Welcome to Datmo’s documentation!¶
Datmo is an open source model tracking tool for developers
Why we built this¶
As data scientists, machine learning engineers, and deep learning engineers, we faced a number of issues keeping track of our work and maintaining versions that could be put into production quicker.
In order to solve this challenge, we found there are a few components that are critical to ensuring this is the case.
- Source code should be managed with current source control management tools (of which git is the most popular currently)
- Dependencies should be encoded in one place for your source code (e.g. requirements.txt in python and pre-built containers)

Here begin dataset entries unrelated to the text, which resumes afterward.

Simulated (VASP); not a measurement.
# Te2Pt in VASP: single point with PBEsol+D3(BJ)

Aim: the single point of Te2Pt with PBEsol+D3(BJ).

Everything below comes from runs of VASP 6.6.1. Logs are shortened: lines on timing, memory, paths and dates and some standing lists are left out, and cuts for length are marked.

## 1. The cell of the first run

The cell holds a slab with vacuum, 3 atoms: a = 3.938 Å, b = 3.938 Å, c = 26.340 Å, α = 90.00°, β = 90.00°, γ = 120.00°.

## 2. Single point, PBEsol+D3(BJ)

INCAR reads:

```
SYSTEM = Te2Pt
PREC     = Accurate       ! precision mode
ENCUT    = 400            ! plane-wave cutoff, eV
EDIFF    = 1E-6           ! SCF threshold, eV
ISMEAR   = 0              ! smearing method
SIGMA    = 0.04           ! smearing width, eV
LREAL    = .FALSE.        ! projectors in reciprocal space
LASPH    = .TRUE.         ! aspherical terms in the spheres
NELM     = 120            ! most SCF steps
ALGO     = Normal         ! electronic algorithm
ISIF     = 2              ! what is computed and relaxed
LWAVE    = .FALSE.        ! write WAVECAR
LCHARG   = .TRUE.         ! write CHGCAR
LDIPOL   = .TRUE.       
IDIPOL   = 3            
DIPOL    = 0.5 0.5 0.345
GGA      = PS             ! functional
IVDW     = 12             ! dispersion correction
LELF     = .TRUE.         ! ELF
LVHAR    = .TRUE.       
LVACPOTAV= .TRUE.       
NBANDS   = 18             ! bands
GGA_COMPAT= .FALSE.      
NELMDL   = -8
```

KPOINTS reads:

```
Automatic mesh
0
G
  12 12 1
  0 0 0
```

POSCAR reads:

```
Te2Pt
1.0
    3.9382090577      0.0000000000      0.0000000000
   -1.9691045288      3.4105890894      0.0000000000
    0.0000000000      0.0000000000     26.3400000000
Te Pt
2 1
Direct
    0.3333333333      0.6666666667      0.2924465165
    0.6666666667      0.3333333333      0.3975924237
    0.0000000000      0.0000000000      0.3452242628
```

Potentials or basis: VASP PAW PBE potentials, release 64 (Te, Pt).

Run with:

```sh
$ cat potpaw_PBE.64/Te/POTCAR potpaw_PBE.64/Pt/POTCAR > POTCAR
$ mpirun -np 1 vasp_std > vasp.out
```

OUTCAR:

- Large files that cannot be stored in source code like weights files, data files, etc should be stored separately
- Configurations and hyperparameters that define your experiments (e.g. data split, alpha, beta, etc)
- Performance metrics that evaluate your model (e.g. validation accuracy)
We’ve encapsulated these concepts in an object called a snapshot. A snapshot is a combination of all 5 of the above components and is the way that Datmo versions models for reproducibility and deployability. Our open source tool is an interface for developers to transform their current model projects into trackable models that can be used for transportability throughout the model building process.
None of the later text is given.